If some key part of this general intelligence was able to evolve in the few million years since our common ancestor with chimpanzees lived, this suggests there may exist a relatively short list of key insights that would allow human engineers to build powerful generally intelligent AI systems.
Maybe. Or maybe not. It’s possible that a “universal AI” (for which no one has an exact model) might not be achievable in a way that aligns with generalized intuitions about it. Recalling a rough quote from some alignment article, “Show me at least one detailed scenario where we survive,” I feel irritated because I detect an implicit assumption about “we die,” and I would be satisfied with “show me at least one detailed scenario where we die.”

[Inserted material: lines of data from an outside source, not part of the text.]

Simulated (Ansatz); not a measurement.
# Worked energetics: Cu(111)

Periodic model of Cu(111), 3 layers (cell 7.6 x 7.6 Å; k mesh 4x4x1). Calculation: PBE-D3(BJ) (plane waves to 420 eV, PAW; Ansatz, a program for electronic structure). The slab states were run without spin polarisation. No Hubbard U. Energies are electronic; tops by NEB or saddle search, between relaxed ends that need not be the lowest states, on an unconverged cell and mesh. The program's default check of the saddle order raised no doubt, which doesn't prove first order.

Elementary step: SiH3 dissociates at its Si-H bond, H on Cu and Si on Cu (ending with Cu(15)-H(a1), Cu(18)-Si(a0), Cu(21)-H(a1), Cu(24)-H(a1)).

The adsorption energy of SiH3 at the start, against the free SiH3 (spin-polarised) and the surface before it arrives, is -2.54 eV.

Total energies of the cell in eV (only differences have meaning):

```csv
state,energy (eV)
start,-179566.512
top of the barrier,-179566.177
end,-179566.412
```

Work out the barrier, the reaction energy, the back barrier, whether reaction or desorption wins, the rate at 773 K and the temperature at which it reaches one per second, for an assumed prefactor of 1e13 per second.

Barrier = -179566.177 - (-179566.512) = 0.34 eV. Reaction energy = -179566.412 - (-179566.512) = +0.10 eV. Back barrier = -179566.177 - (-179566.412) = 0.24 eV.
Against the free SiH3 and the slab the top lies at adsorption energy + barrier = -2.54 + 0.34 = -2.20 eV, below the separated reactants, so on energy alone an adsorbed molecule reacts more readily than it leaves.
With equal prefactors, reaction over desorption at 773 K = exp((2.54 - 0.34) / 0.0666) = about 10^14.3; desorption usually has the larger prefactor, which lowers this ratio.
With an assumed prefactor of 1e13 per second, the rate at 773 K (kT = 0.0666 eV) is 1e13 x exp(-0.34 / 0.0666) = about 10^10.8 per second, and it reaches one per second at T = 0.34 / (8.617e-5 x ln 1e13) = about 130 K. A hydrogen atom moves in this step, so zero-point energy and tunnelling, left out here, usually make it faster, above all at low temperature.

If I postulate that an invisible dragon will appear in my garage in a year, I could start arguing with skeptics by saying, “Show me a detailed scenario in which the invisible dragon does NOT appear in my garage in a year.” They respond with something, but it’s not even a 10-page essay, and I claim the scenario isn’t detailed enough to convince me.
Alternatively, someone could press me to provide a detailed, likely scenario of the invisible dragon appearing in my garage in a year. I’m unlikely to write a 10-page essay with a detailed scenario, and even if I do, I suspect it would reveal many false assumptions and other erroneous predictions.
Thus, when I see a generalized statement like “X has many abilities to do many things in various domains,” it doesn’t shift my confidence that this X will lead the world in the near future into a highly specific, unlikely state (completely destroying humanity within a few years is a much more complex task than not destroying it).
Often, when you don’t have an exact model of a process but make first-system (in Kahneman's sense) generalizations from past cases to guess an outcome, guessing works because some past patterns align and generalization succeeds. However, when it comes to AGI, where some patterns have never been repeated before, generalization might fail.
And I dislike the comfort in statements with assumptions like “we will definitely die, and I don’t have a single exact scenario” because believing in such things once opens the door to overconfidence in other similar scenarios in the future. And this belief influences many motivations—just as the accuracy of one’s convictions depends on being comfortable or uncomfortable with such predictions.
"Humans have a highly universal ability to solve problems and achieve goals across various domains."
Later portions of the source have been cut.